Documentation/filesystems/propagate_umount.txt - linux/kernel/git/tj/wq - Git at Google

 	Notes on propagate_umount()

 Umount propagation starts with a set of mounts we are already going to
 take out.  Ideally, we would like to add all downstream cognates to
 that set - anything with the same mountpoint as one of the removed
 mounts and with parent that would receive events from the parent of that
 mount.  However, there are some constraints the resulting set must
 satisfy.

 It is convenient to define several properties of sets of mounts:

 1) A set S of mounts is non-shifting if for any mount X belonging
 to S all subtrees mounted strictly inside of X (i.e. not overmounting
 the root of X) contain only elements of S.

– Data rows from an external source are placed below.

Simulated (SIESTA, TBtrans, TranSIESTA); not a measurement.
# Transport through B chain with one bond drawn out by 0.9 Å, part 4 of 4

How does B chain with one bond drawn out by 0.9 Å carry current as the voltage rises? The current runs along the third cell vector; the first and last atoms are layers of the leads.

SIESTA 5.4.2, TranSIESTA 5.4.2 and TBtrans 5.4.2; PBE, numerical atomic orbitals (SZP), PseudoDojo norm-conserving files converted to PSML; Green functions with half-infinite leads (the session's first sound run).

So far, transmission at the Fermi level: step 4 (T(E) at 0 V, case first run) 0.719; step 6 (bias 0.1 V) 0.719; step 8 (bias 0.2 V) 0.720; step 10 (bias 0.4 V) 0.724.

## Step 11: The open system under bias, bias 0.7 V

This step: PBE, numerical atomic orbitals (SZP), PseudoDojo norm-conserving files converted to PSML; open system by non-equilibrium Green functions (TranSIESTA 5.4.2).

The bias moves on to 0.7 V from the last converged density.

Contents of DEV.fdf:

 2) A set S is non-revealing if all locked mounts that belong to S have
 parents that also belong to S.

 3) A set S is closed if it contains all children of its elements.

 The set of mounts taken out by umount(2) must be non-shifting and
 non-revealing; the first constraint is what allows to reparent
 any remaining mounts and the second is what prevents the exposure
 of any concealed mountpoints.

 propagate_umount() takes the original set as an argument and tries to
 extend that set.  The original set is a full subtree and its root is
 unlocked; what matters is that it's closed and non-revealing.
 Resulting set may not be closed; there might still be mounts outside
 of that set, but only on top of stacks of root-overmounting elements
 of set.  They can be reparented to the place where the bottom of
 stack is attached to a mount that will survive.  NOTE: doing that
 will violate a constraint on having no more than one mount with
 the same parent/mountpoint pair; however, the caller (umount_tree())
 will immediately remedy that - it may keep unmounted element attached
 to parent, but only if the parent itself is unmounted.  Since all
 conflicts created by reparenting have common parent *not* in the
 set and one side of the conflict (bottom of the stack of overmounts)
 is in the set, it will be resolved.  However, we rely upon umount_tree()
 doing that pretty much immediately after the call of propagate_umount().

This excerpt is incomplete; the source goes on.